• Votes for this article 4 people voted for this
  • Dashboard Insight Newsletter Sign Up

To V or Not To V
Business Intelligence Gets Virtual!

by Claudia Imhoff, President and Founder, www.intelsols.comMonday, December 15, 2008

Example 3: When to use Physical Data Marts

There are some matters to consider when determining whether a dependent physical data mart is appropriate.

  • A change in technology – The data warehouse is best stored in technology that can handle massive amounts of data with fast load and unload times. These are usually relational databases or some form of data warehouse appliance. Some BI technologies may use their own form of proprietary technology or require a technology different from that used for the data warehouse. If this is the case, then you have no choice but to extract a subset of data warehouse data for the application and load it into a separate data mart for
    usage by the BI technology.
  • Performance reasons – Performance of the BI application can be better if a physically distinct data mart is set up for it. For example, heavy data mining analytics can impact the lighter reporting requests if both are performed within the data warehouse environment. It makes sense then to replicate the data mining data into its own environment where performance can be tailored to the data miners’ specific needs.
  • Security reasons – For some organizations, there may be a need to create a separate data mart or warehouse that contains sensitive data or algorithms. Privacy issues, security worries, or in some cases, even compliance regulations mandate a separate and protected environment.

There are disadvantages to building separate physical data marts as well:

  • Redundancy of data – Building a separate physical data mart means more storage, more ETL processing, redundancy of efforts, redundancy of the data, and higher costs. Also, anytime you have to re-extract data from the data warehouse, there is always the chance that the data mart data will get out of sync with the data warehouse data. There should be an established reason or ROI before this process is performed.
  • More IT maintenance and costs – Obviously, creation of a physical data mart means extra work for the BI team. Any time that the data mart design changes (which it certainly will), the data has to be unloaded, the schema changed, and the data reloaded – not a trivial task. In addition, IT must maintain backup/recovery schemes and archiving media for both the data warehouse and physical data marts. Most physical marts require additional hardware and software licenses, which add to the overall costs of the BI environment.
  • Potential inconsistency – Many times, the dependent data mart is created by a line-of-business IT group or by technologically savvy business users themselves. These groups are generally not under the same constraints as the data warehouse implementers are, and therefore, they may not use the same nomenclature, algorithms, or even formatting as was used in the data warehouse. This often causes inconsistency between their analyses and those performed by data warehouse analysts.
  • Bulk movement of data – Because the data mart is physically distinct from the data warehouse, the data must be transferred via the network to the mart. Any time data must be physically moved, there exists the possibility of problems, e.g., the delivery can be delayed or data may be only partially delivered. Secondly, if the data warehouse is updated more than once a day, it may not be possible to reload the physical data marts with each update.

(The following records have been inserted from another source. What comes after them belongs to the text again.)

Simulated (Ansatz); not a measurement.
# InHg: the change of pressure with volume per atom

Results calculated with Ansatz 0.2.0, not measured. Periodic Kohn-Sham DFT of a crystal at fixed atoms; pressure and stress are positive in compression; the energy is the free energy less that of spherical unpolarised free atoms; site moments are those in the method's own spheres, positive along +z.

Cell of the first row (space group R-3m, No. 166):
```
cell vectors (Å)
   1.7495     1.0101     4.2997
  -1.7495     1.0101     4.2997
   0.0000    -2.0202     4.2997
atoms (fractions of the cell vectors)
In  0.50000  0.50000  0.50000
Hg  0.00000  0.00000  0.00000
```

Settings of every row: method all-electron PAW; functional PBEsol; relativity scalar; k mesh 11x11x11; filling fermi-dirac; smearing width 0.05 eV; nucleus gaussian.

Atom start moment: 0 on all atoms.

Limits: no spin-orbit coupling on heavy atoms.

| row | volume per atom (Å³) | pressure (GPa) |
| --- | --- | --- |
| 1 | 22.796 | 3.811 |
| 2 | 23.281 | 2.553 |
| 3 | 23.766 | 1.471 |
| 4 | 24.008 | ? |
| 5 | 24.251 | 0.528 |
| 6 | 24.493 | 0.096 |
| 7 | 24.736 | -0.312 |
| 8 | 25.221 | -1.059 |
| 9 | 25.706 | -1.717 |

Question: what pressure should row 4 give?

Data Warehouse / Data Mart Archiving and Extension Integration Examples

Example 4: Combine Data Warehouse (or Data Mart) Data with Archived Data Warehouse Data

Many enterprises now archive older, infrequently used snapshots of data warehouse data to other media. Because the data is not contiguous with the data warehouse, it may be difficult to satisfy one-off queries that span the two data forms. The easiest and fastest way to combine these sets of data is to use virtual data federation technology. Rather than physically (re)loading archived data into the data warehouse, the BI team can quickly create a virtual environment with EII technology. When the query completes, the virtual combination can be just as quickly dismantled.

The advantages and drawbacks to this approach are the same as for a virtual data mart (Example 2). Fortunately there is one other advantage for this virtual scenario: usually very few users require the ability to span long timeframes of data warehouse data so their queries will usually not affect the performance of other users.

Example 5: Combine Data from Multiple Data Warehouses

Another scenario all too common in enterprises today is the existence of multiple data warehouses. The reasons for this are varied – mergers and acquisitions, political or cultural constraints, and security or privacy concerns to name just a few. Inevitably, a request will come up that requires data from these warehouses. Without having to overhaul the entire BI environment, such requests can often be satisfied by using virtual data federation techniques to create a virtual connection between the physical stores.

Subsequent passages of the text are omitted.